These survivors told me stories that were unimaginable, stories of great pain and suffering. The interviews began with stories of the survivor’s childhood and then proceeded onto deportation, separation from their families, life in the concentration camps, liberation and now, their time following the Holocaust.

They told their stories as if they’d been born to tell their stories. All told me they felt better after they spoke. After the conference, upon returning home to San Francisco, I used my skills in journalism to write stories of my experience, drawing conclusions about my time with the Holocaust survivors and witnesses. At this point in time however, magazines and academic journals were not interested in the Holocaust. Most institutions viewed the Holocaust as a thing of the past, something that had ended decades ago. The forming of the United Nations after the murder of 6 million Jews, and 5 million political dissidents, homosexuals and gypsies was seen as enough.

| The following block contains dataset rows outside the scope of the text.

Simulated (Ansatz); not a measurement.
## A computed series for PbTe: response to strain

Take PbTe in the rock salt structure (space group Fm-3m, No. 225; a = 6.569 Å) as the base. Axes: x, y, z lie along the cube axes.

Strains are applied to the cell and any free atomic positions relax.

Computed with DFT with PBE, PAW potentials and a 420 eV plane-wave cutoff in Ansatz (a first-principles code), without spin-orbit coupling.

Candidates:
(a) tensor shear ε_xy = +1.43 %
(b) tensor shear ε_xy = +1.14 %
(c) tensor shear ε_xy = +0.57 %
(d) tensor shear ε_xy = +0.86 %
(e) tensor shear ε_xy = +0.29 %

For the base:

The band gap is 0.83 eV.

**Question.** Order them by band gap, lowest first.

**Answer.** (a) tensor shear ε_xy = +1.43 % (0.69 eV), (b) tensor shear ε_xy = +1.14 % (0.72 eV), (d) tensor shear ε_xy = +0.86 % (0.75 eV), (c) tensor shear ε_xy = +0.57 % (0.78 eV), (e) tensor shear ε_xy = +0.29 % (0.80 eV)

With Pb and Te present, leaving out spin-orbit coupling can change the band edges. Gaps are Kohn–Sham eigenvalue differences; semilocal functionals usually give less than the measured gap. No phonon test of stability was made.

Despite countless efforts to submit my articles and create awareness of the Holocaust survivors, the articles were not selected by publishers. This led to the creation of the Holocaust Oral History Project, now called the Bay Area Holocaust Oral History Project, a nonprofit organization whose mission is to record the stories of Holocaust survivors to raise public awareness of the Holocaust. With a staff of three people and approximately 100 volunteers, the Project was able to secure and record the oral histories of 1400 survivors in 1700 taped sessions. The interviews were recorded on video, as well as audio sessions. The collection of the oral histories have been donated to the U.S.Holocaust Memorial Museum in Washington D.C. and are now accessible to the public. I worked for the project from l98l to l996.

In 1983, I participated in the next conference of Holocaust survivors and witnesses. I brought twenty-five public radio reporters with me and we interviewed 150 survivors. And so it began, tape by tape, until we built one of the largest collections in the country. Thanks to many volunteers and interviewers, our project flourished. I’m proud that we were of assistance to projects in Buenos Aires, Stockholm, Paris, London and Johannesburg.

In 1993, Steven Spielberg released Schindler’s List and discovered that the stories of most Holocaust survivors were not being saved. As a result, Spielberg created the Shoah Foundation for Visual History. Through his research, he came across my work and invited me to be his first consultant. Spielberg started projects around the world and collected 53,000 testimonies worldwide.

In l992 & l993 my collaboration with military historian Eric Saul resulted in the discovery of two lost stories of the Holocaust. We did extensive research on the 522nd Field Artillery Battalion, a small unit of Japanese American soldiers who played a role in the liberation of the Dachau complex, specifically the subcamps and Landsberg-Kaufering Death March. We are also proud to have discovered the story of Chiune Sugihara, the “Japanese Schindler”. Sugihara and his wife Yukiko saved Jews in l940 when Mr. Sugihara issued visas to thousands of Polish Jews fleeing Europe, against the orders of Japan. Sugihara issued transit visas to the refugee’s and the Dutch Consulate, Jan Zwartendijk issued destination visas. Eric and I partnered in this work with Noby Yoshimura and Harry Fukahara.

Speaking transforms survivors. Through testimony, many survivors report that they began their journey to personal healing. Many survived in order to testify.  Many of our interviews had a transformative quality. Positive changes occur for both the respondent and the interviewer. For many of the survivors I personally interviewed, I found that they seemed revived and emerged from the process looking years younger.

Over the years, there has been an opening in the public consciousness in accepting the Holocaust. Dialogue is opening and people are discussing oral histories, and they are inviting oral historians into academic studies. Oral histories create a fuller picture and tell the stories that make us complete, those important stories that are not found in history books. The Bay Area Holocaust Oral History Project still continues to interview survivors in the San Francisco Bay Area. 

Thank you to all who work to remember our history.